The wind, in the form of a dust devil, took my hat many years ago. I was 5 years old. I stepped out into the calm and warming day crowned by my new straw cowboy hat. I beamed beneath its brims as I showed it off to the daily gods.
The mysteries. It took many days of piñon picking covered in tree pitch and aching knees to afford that fine hat from the local trading post. The gods must have felt a tinge of jealousy. The calmness of the day erupted into a moving chaos and tumult of dust and debris. “Yii wo’ de’ Yii wo’ de’, naa ko ol, dissi’ ni’!!” Stay away, stay away from me, spirit wind!
Before I could utter those words to ward off its effects, I felt my head exposed and my beautiful cowboy hat rise with the tumbleweeds and sheep camp remnants. I tried running after it; I tried catching it. It only rose higher and further away to the north. Dust and tears blinded me as I lost sight of the hat dancing on disturbed updrafts. I yelled after it to no avail.
Many days afterwards, I walked after the sheep, stumbling through sagebrush-choked arroyos and hills looking for my hat. A prayer held on my lips. I gazed across clay-laid valley and salmon-colored sandstone slick rocks. I even peered into holes badgers made. I yelled to the ravens, “Shi K,is, chi ch,aa sha h. Yinni’ i ish?” My brothers, My hat. Have you seen it? Please show me!
Only their shadows in flight moved across the sand dunes. All that summer, I walked the land toward the north, our neighbor’s grazing area … hoping. Maybe they found it. No. My oldest brother Tom said to me, “Even if you find it you must not wear it for it has been contaminated by the spirits. There is no ceremony for that … yet.” I believed him. I finally resigned to the fact my hat was gone, swirled into mystery.
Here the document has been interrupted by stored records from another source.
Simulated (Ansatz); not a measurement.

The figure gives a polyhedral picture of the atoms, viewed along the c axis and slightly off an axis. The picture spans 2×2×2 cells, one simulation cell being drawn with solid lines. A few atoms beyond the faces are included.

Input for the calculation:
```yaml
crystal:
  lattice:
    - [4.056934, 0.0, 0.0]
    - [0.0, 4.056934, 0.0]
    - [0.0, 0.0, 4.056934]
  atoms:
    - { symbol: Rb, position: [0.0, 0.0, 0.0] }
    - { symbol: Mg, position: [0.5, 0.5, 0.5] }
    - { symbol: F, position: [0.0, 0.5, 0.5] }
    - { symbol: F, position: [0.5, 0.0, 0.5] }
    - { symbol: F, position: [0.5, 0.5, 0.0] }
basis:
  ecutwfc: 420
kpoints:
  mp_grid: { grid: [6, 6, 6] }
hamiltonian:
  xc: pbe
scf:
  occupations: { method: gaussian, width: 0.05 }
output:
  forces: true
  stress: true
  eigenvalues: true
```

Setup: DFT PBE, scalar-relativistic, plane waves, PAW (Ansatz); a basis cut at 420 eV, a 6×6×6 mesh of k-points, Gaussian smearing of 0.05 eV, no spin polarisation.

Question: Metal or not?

Since that day, I have worn and worn out many hats—cowboy hats of straw and felt. It was way to also hold my thoughts in as well as to provide shade on my “chizzhie” face. A halo of sweaty beige framed my chizzhie-ness (dry, sweat-stained skin). I have since lost many hats, some in dramatic ways, others due to my own neglect. In the 1970s, I lost the entire inventory of my impounded car in a major California city: my saddle, my saddle blankets, my buckle and, of course, my grey felt wide-brimmed Stetson, the inside of the crown had my phone listing scribbled in black ink.
My latest headgear was a series of felt fedoras, narrow-brimmed and formed by living. Strangers did stop me on the streets asking if they could buy my hat. I refused to part with it. Like an old buddy, a security lid for my soul.
My grandfather’s Navajo name was “Hosteen Bi ch,aa aal tsissi’.” Mr. Small Hat. It crowned that large blacksmith and wheelwright with a handlebar mustache like a mythical king with sparks flying all about.
We are told not to eat with our hats on because we are just feeding our hats while our bellies continue to complain.
Recently I lost another hat. The hat I am usually seen with. The little brown hat was taken by another wind high up in the French Alps. I wave it into mystery, gifted to the mountain I concluded. On that beautiful height rung by snow packed ranges, I tried gazing into the void; I wanted to catch the last glimpse of it. It soared high before disappearing beyond the rocky edge and into the ancient energy of this different land. I would like to believe that some little animal made a home of it—maybe a bird formed a nest into it.
It was a hat full of stories. It was kissed by the dew in Monet’s garden in Giverny, France, dipped in the Mediterranean Sea. If it could talk, it would scream. Tiny tufts of my Dineh hair are resting on the great Alps.
Maybe if another wind blows my hat will fly onto the Italian side. I am happy my hat ended up where it did. Why I was there is another story for another issue. Ha go neii’ Shi Ch,aa’.